I guess written apologies are supposed to be more thoughtful, but in this case, you think someone at Skype could have called.
In one of the clearest signs yet that the company has moving towards the big leagues of the telecommunications industry, Skype chose to explain the three-day outage of its peer-to-peer phone service by posting a statement on its corporate Web site. And it's a lousy statement, on several levels.
Take part one, which comes directly from CEO Niklas Zennström, who comes the closest to an actual apology. "We're very sorry that Skype was unavailable because we know how much people enjoy using it." Imagine if, say, the Toronto Transit Commission, which has to apologize for delays at least a few times a week, added "We apologize for the inconvenience, because we know how much fun it is to ride the Rocket!" A tip to vendors of all kinds: When you've screwed up, skip the rah-rah when you've manage to restore service.
The more detailed explanation can be found on a blog, which basically says the whole thing came crashing down because of Microsoft's regular security updates. This may rankle the many IT managers who became Skype earlier adopters. If they can get through Patch Tuesday without the sky falling, why shouldn't a firm that wants to be taken seriously by business users? Adding embarrassment to insult and injury, Skype admits that it uses self-healing software, suggesting that the automation of such networks is not necessarily a reliable approach.
"Skype has now identified and already introduced a number of improvements to its software to ensure that our users will not be similarly affected in the unlikely possibility of this combination of events recurring." What combination would that be? Patch Tuesday comes every month, and presumably users will reboot after using Windows Update. There's no point in going into the level of detail Skype does about its system failure if it's not going to provide real assurance.

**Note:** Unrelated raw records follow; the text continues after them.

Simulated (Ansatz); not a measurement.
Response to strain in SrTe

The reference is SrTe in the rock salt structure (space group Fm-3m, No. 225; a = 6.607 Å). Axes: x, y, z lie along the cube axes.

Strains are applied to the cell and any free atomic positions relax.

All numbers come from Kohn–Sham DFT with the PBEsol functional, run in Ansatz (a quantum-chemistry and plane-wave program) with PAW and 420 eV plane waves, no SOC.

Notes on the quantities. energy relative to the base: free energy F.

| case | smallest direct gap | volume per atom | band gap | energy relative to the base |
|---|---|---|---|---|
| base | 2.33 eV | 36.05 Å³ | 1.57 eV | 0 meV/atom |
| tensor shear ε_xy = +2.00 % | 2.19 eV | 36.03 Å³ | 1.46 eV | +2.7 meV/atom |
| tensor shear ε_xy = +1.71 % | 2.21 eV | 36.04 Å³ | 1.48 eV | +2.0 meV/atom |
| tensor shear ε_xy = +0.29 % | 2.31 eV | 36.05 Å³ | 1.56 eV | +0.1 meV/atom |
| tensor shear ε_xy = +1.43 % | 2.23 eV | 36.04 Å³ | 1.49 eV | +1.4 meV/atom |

Instead, we get self-righteousness: "We would like to point out that very few technologies or communications networks today are guaranteed to operate without interruptions," the post says. "We are very proud that over the four years of its operation, Skype has provided a technically resilient communications tool to millions of people worldwide." I would love to know what the people at Bell, Telus, MTS Allstream or any traditional phone company would say about a firm that attempts to justify its problems with such a short track record. In fact, plain old telephone service (POTS) is routinely bandied about by other kind of service providers are the bar by which they set their own efforts. If Skype really sees itself as a successor to POTS, it should be aiming higher still.
IT companies are defined by how they respond in the bad times. As Skype tries to prove it's ready for prime time, it might not want to wallow in its users' hand-holding. For example, the blog entry ends, "The Skype community of users has been incredibly supportive and we are very grateful for all their good wishes." If I used Skype, I'd be tempted to call around and find out what exactly those well-wishers were thinking.